Eastern Europe Joins the Western Balkans: A New Start for the EU’s Enlargement Policy?

June 13, 2023
Khrystyna Parandii
3 min read
Photo credit: Shutterstock.com

Khrystyna Parandii is a ReThink.CEE fellow at the German Marshall Fund of the United States with expertise in political and conflict analysis, obtained from diplomatic institutions, international organizations, civil society, and think-tanks. Having served as political officer at several European embassies in Kyiv and as international relations manager at Ukraine’s largest reform-oriented civil society coalition, she focuses on the intersection of international relations, EU integration, and the reform process in Ukraine. She holds an MA in European studies from Maastricht University and another one in international relations and diplomacy from the College of Europe. 


The geopolitical shock of Russia’s full-scale invasion of Ukraine in 2022 has resuscitated the EU’s enlargement policy, which had been in a stalemate for years. In June 2022, the EU granted candidate status to Moldova and Ukraine, and recognized Georgia as a potential candidate. This seemed unrealistic before for these “front-runners” of the Eastern Partnership policy, which for long has been perceived in the EU as an alternative to enlargement. Moreover, significant progress was made in the EU’s relations with the Western Balkan countries, with accession negotiations finally opened with Albania and North Macedonia after years of delay, and Bosnia and Herzegovina designated as a candidate country.  

These important decisions have created elevated expectations regarding the next steps in the countries of both regions. However, the risk of disillusionment with the enlargement policy in the EU and the candidate countries is high, unless the shortcomings of the current process are addressed by both sides. This paper looks at how enlargement policy could become more credible and effective for new and old candidate states while remaining attractive and beneficial also for the EU and its member states.  

To this end, the paper examines the current configuration of the enlargement policy and the impacts of Russia’s war in Ukraine on it. It also takes stock of the challenges and shortcomings of the enlargement process, based on lessons from the Western Balkans’ long-running experience with it. While enlargement policy has become more significant for the EU and the candidate countries since 2022, the progress of the latter towards membership remains challenging in view of their problematic internal developments as well as doubts regarding the EU’s absorption capacity and disagreements among member states. The paper looks at existing ideas for reforming enlargement policy and possible optimal ways ahead in terms of tweaks to the EU’s policy and the candidate countries’ accession strategies and expectations. 
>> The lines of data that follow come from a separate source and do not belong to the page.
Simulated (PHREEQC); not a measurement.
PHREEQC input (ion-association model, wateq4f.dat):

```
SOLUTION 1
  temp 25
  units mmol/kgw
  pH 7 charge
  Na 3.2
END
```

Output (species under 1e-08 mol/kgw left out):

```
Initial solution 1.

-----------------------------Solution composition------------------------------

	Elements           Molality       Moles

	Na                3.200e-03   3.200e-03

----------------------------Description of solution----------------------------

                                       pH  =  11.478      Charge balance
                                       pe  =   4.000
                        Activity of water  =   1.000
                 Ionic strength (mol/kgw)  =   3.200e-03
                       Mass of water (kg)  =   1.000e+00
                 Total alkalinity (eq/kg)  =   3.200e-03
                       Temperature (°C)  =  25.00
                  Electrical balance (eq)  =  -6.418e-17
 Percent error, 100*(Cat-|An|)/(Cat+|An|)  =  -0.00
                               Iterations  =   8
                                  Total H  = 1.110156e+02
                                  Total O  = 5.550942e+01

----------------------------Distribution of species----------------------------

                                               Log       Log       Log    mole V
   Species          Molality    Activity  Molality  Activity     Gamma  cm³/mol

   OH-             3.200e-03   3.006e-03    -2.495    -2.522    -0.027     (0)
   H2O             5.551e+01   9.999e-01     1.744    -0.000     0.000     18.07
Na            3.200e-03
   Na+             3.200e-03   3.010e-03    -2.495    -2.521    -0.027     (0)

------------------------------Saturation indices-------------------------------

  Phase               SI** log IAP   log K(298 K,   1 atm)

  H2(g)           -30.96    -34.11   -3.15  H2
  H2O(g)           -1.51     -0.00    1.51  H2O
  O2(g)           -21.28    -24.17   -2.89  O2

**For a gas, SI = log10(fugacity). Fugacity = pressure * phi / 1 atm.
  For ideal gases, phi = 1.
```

Existing proposals for a gradual EU accession should be the cornerstone of reforms to enlargement policy. This model envisages that candidate countries will be able to get greater access to EU programs and funds based on their progress in accession negotiations even before full membership. This can help create positive dynamics in the accession process given that addressing the EU’s absorption capacity issues will likely take many years.  

However, the proposed institutional changes alone will not be sufficient to overcome the existing enlargement challenges. 

Therefore, there are additional steps the EU and its member states can take to make the accession process more credible. It is also necessary to build grassroot support for enlargement in the EU and in the candidate countries as well as to further invest in democratic consolidation in the Western Balkans and Eastern Europe—while simultaneously developing better mechanisms of post-accession conditionality to guarantee the compliance of new member states with EU norms and rules. As far as the candidate countries are concerned, their governments must avoid creating unrealistic expectations around the enlargement process among their populations and find ways to cooperate among themselves on accession-related matters.